Georgia is a right to work state

Despite being located in the Racism Belt, Georgia avoided the fate of its neighbors. The #2 result was “Georgia is your friend,” which would make a great tourism slogan printed on beach towels.

Hawaii is no paradise

The internet is filled with liars telling lies.

Idaho is the most corrupt state

According to the Center for Public Integrity, when it comes to corruption Idaho scores a D—. That’s terrible, but not nearly as bad as those states with F grades:  Georgia, Maine, Michigan, South Carolina, South Dakota, Virginia, and Wyoming.

Illinois is broke

Hard to believe the state that gave America Rod Blagojevich doesn’t have it’s financial house in order. C’mon, Illinois! Actually, this one’s kind of economic pickle.

Indiana is the worst state

There can only be one “worst state” so Indiana’s going to have to fight California to determine which one is truly the dregs of American states. Hoosiers vs. Hollywood has pay-per-view gold written all over it.

Iowa is boring Yahoo

Yes, a lot of people have asked the question, “Is Iowa boring?” And yes, that question has largely been answered with an affirmative. However, it’s doubtful any of these nay-sayers ever experienced the excitement of being lost in a corn maze.

Kansas is being poisoned

Is that true? Is Kansas really being poisoned? Someone should really get to the bottom of this.

Kentucky is a state Family Guy

“Kentucky Is a State” is a song sung by Peter Griffin in the animated TV show Family Guy. It is not complimentary of the good people of Kentucky.

Louisiana is a weird state

Really? Name one thing that’s weird about Louisiana. Oh, there are hundreds of weird things about Louisiana.

Maine is beautiful

Not only that, but Maine also has a really good personality and it’s the #1 U.S. State for Cat Lovers.

Maryland is a southern state

Maryland does indeed reside below the Mason-Dixon Line. In fact, if the south was a pair of mom jeans, Maryland would be the frumpy elastic waistband.

Massachusetts is a coffin

Before you go getting all spooked out about Massachusetts you should know that “Massachusetts Is A Coffin” is a 31-track album featuring a compilation of some of the “best hardcore bands in Massachusetts.”

Michigan is vendor

Apparently everyone in Michigan wants to be a food vendor, a craft vendor, or learn how to break into a vending machine.

Minnesota is more corrupt than acknowledged

Even Minnesota’s online search queries are written in a really passive voice.

Mississippi is racist

Right now there’s a racist in Mississippi who’s relieved to discover it wasn’t “Mississippi is obese” or “Mississippi is illiterate.”

Missouri is awesome

This is true, but you probably won’t know how awesome until you watch this video.

Montana is for badasses

If you’re not a badass and you’re driving across Montana it’s going to be 551 miles without a bathroom break.

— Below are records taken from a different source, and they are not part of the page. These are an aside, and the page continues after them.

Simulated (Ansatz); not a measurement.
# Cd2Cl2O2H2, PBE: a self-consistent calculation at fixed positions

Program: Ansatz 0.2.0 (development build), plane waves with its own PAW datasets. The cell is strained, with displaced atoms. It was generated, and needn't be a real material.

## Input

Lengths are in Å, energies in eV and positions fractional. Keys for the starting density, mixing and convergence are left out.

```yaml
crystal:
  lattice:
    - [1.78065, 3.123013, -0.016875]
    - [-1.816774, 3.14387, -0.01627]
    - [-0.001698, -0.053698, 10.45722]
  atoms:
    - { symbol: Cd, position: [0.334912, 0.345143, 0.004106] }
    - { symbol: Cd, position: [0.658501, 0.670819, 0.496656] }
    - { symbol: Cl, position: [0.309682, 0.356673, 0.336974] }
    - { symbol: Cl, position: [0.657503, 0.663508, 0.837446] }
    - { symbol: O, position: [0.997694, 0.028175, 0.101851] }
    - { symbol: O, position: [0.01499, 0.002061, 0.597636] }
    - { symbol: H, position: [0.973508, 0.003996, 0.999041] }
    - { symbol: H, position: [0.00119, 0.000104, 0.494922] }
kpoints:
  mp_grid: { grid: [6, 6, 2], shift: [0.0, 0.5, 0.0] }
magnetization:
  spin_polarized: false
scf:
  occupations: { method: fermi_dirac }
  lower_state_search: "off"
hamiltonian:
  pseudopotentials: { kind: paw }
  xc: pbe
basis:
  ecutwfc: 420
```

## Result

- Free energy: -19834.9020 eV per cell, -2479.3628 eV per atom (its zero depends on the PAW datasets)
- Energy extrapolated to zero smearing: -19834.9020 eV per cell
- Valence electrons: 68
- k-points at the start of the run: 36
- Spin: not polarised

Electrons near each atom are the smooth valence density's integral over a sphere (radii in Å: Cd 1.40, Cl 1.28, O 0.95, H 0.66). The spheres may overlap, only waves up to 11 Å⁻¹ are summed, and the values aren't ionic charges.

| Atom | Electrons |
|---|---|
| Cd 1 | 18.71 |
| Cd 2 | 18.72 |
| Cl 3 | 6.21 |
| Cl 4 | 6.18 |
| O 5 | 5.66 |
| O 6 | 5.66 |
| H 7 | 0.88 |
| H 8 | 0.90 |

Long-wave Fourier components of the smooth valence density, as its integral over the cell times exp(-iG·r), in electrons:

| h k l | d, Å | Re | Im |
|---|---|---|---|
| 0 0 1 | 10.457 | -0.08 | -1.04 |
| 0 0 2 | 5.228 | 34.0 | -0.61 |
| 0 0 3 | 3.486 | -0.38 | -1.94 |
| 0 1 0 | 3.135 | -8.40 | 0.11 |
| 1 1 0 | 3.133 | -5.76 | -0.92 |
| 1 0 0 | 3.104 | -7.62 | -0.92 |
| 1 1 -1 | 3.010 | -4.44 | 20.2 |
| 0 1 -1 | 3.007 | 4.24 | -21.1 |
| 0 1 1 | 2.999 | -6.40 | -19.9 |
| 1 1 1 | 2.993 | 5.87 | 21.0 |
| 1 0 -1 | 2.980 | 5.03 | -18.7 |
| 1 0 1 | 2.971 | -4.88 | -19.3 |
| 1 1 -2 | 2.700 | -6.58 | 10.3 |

Nebraska is for lovers t-shirt

There’s not a lot going on in Nebraska so there’s little to distract two lovers from the act of lovemaking. The “Nebraska Is For Lovers” cotton T-shirt even doubles as lingerie in Nebraska.

Nevada is the most mountainous state

With 172 mountain peaks over 2,000 feet, Nevada is technically the most mountainous in the country.

New Hampshire is awesome

Great, now Vermont is going to get all insecure and need a pep talk. It’s just such a needy state ever since Maine called it fat at that party.

New Jersey is ilanlari

“Ilanlari” is a Turkish word that means “ads.” So New Jersey is for ads. Not “Jersey Shore” or “corruption” or or “mafia stereotypes” or “pollution.” That distant sound of clapping you hear is the whole state of New Jersey simultaneously high-fiving.

New Mexico is horrible

Looks like Arizona’s been up late slandering it’s neighbor online again. Let it go, Arizona.

New York is a dump

Technically, Staten Island was a dump—literally a landfill—but the whole state?

North Carolina is my home

When people from South Carolina sneak across the border to start new lives in North Carolina, they do whatever it takes to blend in, include repeating the mantra “North Carolina is my home” over and over until they believe it.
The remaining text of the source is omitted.